The special deck of playing cards is sorted into seven different sets, as shown below. Each set contains six different colors - three warm colors (red, orange and yellow) and three cool colors (purple, blue and green).

Each Bonus card shows three bonus combinations of these colors (red/purple, orange/blue and yellow/ green); only one of the six colors appears on each of the other cards.

Each of the Common, Bi, Tri, Quad and Quint cards has a point value which appears in the center of the card; the Bonus and Identity cards function only as reference cards and thus have no point values.

When Trading, Buying or Leaping, cards rank as follows: Common (lowest), Bi, Tri, Quad and Quint (highest).


The number of Bonus, Common and Identity cards used in a game varies according to the number of players. After sorting the deck into sets, remove the following cards and return them to the storage box:

  • 2 Players - Remove 2 Bonus cards, 12 Commons (two of each color) and 4 Identity cards (any colors).

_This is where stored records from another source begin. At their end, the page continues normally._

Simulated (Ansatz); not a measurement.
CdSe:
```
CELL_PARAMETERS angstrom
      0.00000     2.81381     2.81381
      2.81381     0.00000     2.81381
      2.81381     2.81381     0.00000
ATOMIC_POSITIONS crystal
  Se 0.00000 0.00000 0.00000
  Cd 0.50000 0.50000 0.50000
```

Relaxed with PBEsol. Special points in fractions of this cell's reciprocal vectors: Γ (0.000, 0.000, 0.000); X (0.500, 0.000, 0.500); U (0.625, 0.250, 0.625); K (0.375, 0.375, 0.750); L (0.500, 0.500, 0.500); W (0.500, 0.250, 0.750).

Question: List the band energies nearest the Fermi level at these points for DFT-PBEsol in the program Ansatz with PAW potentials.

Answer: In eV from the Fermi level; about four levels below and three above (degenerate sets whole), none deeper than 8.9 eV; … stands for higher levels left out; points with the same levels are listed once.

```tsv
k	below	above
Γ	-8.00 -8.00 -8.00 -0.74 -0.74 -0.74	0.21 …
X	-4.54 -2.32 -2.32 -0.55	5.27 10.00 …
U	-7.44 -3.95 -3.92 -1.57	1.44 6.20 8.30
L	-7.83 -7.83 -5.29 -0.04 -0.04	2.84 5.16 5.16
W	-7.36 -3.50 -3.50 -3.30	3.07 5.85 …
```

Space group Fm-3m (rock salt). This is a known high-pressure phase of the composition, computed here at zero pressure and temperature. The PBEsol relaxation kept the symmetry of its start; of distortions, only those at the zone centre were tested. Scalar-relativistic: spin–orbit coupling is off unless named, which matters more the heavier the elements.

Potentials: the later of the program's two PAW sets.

  • 3 Players - Remove 1 Bonus card, 6 Commons (one of each color) and 3 Identity cards (red, orange and yellow).

  • 4 Players - Remove 2 Identity cards (yellow and green).

After removing the specified cards, place one Bonus card face up on the table in front of each player. Shuffle the remaining sets separately and place one Identity card face up on the table next to each player's Bonus card.

Arrange the Bi, Tri, Quad and Quint cards in columns in the center of the table as shown. Stack the 10 Monads (disc-shaped objects) face up to the right of the Quint cards. Deal six Commons, one at a time, face down to each player.

There are no Commons on the table prior to the first play. The discard pile will be created by the first player. The drawing deck is created when one player, during his turn, "flips" (turns over) the discard pile.

Each player picks up his hand of six Commons and play begins. Player to dealer's left has first turn and play moves clockwise.

Game Play

The object of play is to advance from the Commons through the Bi, Tri, Quad and Quint cards to the Monads by trading, buying and leaping. During your turn, you may make as many trades, buys, or leaps as you wish.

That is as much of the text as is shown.